Hommer Tool and Manufacturing Company (Arlington Heights, Illinois) employs about 40 people. Its equipment includes six CNC lathes, one CNC machining center, grinding, honing and wire EDM equipment. The company emphasizes precision processes and quality workmanship. It accepts mostly shorter run jobs with tight tolerances, many for the injection molding industry.
James "JR" Hommer, vice president, was looking for a way to reduce the time it took to complete a very difficult boring job. The job took 21 minutes per part to complete with multiple roughing and finishing processes. It required 10 minutes of hone time.

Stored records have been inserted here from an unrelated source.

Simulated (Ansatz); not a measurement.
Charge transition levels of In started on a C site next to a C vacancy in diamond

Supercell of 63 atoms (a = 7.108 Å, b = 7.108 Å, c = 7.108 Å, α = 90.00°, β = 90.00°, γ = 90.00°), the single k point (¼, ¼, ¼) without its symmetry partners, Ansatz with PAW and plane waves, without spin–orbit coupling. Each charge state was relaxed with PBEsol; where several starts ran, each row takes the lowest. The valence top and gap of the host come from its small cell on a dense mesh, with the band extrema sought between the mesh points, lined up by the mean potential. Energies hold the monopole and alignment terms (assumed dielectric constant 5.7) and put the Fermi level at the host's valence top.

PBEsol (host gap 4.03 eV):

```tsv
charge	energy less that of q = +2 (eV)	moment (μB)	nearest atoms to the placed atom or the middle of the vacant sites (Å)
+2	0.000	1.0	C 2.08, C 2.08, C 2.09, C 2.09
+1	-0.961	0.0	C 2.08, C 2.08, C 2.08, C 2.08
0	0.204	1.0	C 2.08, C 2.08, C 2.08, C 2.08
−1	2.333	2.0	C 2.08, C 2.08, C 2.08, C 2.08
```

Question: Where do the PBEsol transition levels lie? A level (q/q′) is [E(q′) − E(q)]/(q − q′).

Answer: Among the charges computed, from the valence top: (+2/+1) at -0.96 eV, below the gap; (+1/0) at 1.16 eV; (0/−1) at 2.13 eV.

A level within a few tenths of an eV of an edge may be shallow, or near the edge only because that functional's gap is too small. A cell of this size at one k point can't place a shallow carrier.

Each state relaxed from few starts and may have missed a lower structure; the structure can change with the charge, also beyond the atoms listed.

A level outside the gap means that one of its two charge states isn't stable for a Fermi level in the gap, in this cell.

The material used for the cylindrical workpiece was Inconel, a strong, resilient aerospace alloy that can be tough to machine. Hommer Tool, a job shop specializing in close tolerance round tooling, had to remove 0.060 inch of material and keep tolerance within ± 0.0005 inch.
The diameter of the bore was 1.290 inches and the depth was 9 inches—a diameter to length ratio that would exceed any published standards, according to Mr. Hommer.
Application engineer Jeff Stone of KPT/Kaiser Precision Tooling, Inc. (Elk Grove Village, Illinois), and distributor Tom Senger, West Side Industrial Supply (South Elgin, Illinois), came up with a possible solution. They proposed dispensing with the honing operation and reducing the multiple roughing and finishing processes to a single, two-sided operation on a lathe using KPT/Kaiser's 10.315.301 twin cutter roughing head.
KPT/Kaiser twin cutters have not often been considered for applications on lathes, and Mr. Hommer had to be persuaded that the same tool would do both roughing and finishing within the tight tolerance. "No one had samples to prove the process," he says. "It was putting a lot of risk on me." On the other hand, none of Hommer's other tooling suppliers had a competitive bid for the job, so Mr. Hommer decided to take the chance.
Everyone was pleased with the results. "It cut a 21-minute job to 9 minutes" Mr. Hommer says. Considering that Hommer's contract called for producing 2,000 of these pieces for a military application, saving 12 minutes per piece meant significant cost reduction.
"We don't like to talk specific dollars, but we can say that Kaiser tooling helped to make this a profitable contract," Mr. Hommer says. "We used a carbide bar with coolant through," says Mr. Stone. "The bar length was 13.8 inches, long enough to cut a bore 12.1 inches deep. This is an in-stock item at KPT/Kaiser, where our competition was quoting specials."
"Running a twin cutter on a lathe requires much closer attention to setup detail than in rotating tool applications," Mr. Stone adds. "We have to align the inserts parallel to the ways of the machine. In this case, we were using one insert for roughing and the other side for finishing, making two operations with the same tool. The cutting edges of the inserts have to be positioned precisely on the centerline and the length of the tool must be precisely parallel to the centerline of the bore to be machined."
Hommer used a 11.654.968 TiAlN-coated insert. They roughed out 0.040 inch at 100 SFM/0.003 IPR and finished at 200 SFM/1.8 IPR, removing 0.020 inch of material.
"‘Never been done' has never been a term in our vocabulary," says Mr. Hommer. "We welcome new manufacturing challenges!"